Okay… now that everybody is up to speed…  The KP story is either a “glass half full” or “glass half empty” story, depending on one’s psychology.  KP trumpets that “14 Nations Supported Russia”, but the downside is that twice that number, 27 nations, did NOT support Russia.  And, de facto, went along with the anti-Russia hysteria unleashed by Great Britain in recent weeks.

Supported Russia in what?  you may reasonably ask.  Well, apparently, Russia called an extraordinary session of the Council and proposed some type of investigation of the Skripal affair.  Showing that they have nothing to hide.  But Russia’s nemesis, Great Britain, is all, like, “No!  We don’t want an investigation!”  Because they know they have been lying, and rather baldly at that.  So, long story short, Britain and the U.S. strong-armed the usual suspects (and some unusual ones as well) to vote against the Russian proposal.

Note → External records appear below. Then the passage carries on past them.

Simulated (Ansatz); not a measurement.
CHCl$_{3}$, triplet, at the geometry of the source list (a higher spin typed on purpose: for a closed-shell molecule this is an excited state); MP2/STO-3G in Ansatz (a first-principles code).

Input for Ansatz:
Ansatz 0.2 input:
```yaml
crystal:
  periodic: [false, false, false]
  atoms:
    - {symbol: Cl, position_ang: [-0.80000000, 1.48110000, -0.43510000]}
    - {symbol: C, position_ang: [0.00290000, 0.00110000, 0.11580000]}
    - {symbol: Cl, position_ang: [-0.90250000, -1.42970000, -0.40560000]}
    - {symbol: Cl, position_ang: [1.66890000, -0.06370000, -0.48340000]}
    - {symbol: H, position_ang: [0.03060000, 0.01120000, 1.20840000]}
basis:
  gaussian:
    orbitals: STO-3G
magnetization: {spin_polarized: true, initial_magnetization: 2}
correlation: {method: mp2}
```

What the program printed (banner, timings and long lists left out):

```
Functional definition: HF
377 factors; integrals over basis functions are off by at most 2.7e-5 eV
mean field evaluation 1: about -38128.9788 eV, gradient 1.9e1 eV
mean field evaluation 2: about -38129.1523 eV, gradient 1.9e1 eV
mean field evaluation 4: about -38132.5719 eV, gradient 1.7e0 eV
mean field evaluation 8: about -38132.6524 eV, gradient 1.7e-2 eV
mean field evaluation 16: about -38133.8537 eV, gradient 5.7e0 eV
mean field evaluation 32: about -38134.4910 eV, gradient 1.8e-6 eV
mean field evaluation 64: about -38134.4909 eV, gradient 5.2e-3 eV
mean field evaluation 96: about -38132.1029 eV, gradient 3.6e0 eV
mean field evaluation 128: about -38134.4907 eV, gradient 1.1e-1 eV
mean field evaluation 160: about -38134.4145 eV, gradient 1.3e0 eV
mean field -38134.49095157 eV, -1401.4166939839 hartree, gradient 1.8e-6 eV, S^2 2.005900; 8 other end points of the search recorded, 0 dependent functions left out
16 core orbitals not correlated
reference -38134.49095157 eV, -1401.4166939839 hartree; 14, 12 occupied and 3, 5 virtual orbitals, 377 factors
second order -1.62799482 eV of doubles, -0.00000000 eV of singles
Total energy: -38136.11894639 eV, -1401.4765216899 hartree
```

But, in the course of doing a bit of additional research for this piece, I found that the lining up of the votes does not correspond to what OPCW itself claims is the composition of their Executive Council in the current term (2018-2019), with the rotation occurring in May.

See, there are 41 nations comprising the Executive Committee of the Organization For the Prohibition Of Chemical Weaspons (OPCW).  And my planned value added here was to list them out, in alphabetical order, and in bullet form so that they could be held accountable for their vote in the Skripal affair:

  • Algeria
  • Argentina
  • Australia
  • Azerbaijan
  • Bangladesh
  • Belgium
  • Brazil
  • Cameroon
  • Chile
  • China
  • Colombia
  • Estonia
  • France
  • Germany
  • Great Britain
  • Ghana
  • Guatemala
  • India
  • Iran
  • Italy
  • Japan
  • Kenya
  • Libya
  • Mexico
  • Morocco
  • Pakistan
  • Panama
  • Peru
  • Poland
  • Russia
  • Saudi Arabia
  • Senegal
  • Slovakia
  • South Africa
  • South Korea
  • Spain
  • Sudan
  • Sweden
  • Switzerland
  • United States of America
  • Vietnam

Everybody agrees that Azerbaijan is a very nice country!

So count them out if you like, there are 41 of them.  Then, returning to my original KP story, there is a list of the 14 members of the Council (including Russia) who voted for Russia.  But the discrepancy is, that with the exception of Azerbaijan, Iran, and Russia herself, none of these alleged 14 pro-Russian nations is included above, as a member of the OPCW Executive Council:

  • Armenia
  • Azerbaijan
  • Belorussia
  • Cuba
  • Iran
  • Kazakhstan
  • Kirgizia
  • Nicaragua
  • Pakistan
  • Russia
  • Syria
  • Tadjikistan
  • Uzbekistan
  • Venezuela

So, I don’t know how to resolve this discrepancy.  Bottom line is that the vote was held “behind closed doors”, so people are not even supposed to know how it went down.


  1. OPCW listed the member-states of their Executive Council wrong on their website; or
  2. Djuma got the story wrong.  Apparently Djuma was reporting off a Tweet by the Russian Ambassador to the Netherlands, who listed out those 14 countries.  Maybe the Ambassador just got it wrong, and these were just rank-and-file OPCW nations who offered verbal support to Russia?
  3. I am just being dumb, and there is something here I don’t understand.

According to the Chinese news agency, Russia did actually get 23 members of the 41 to either vote “for” or abstain (and, what with such knee-capping going on, we must count an abstention the same as a “pro”).  Unfortunately for Russia, they needed 2/3 votes to pass, so if my math is correct, they needed 26 or perhaps 27 votes out of the 41.  And they only got 23.  But 23 is still more than 14!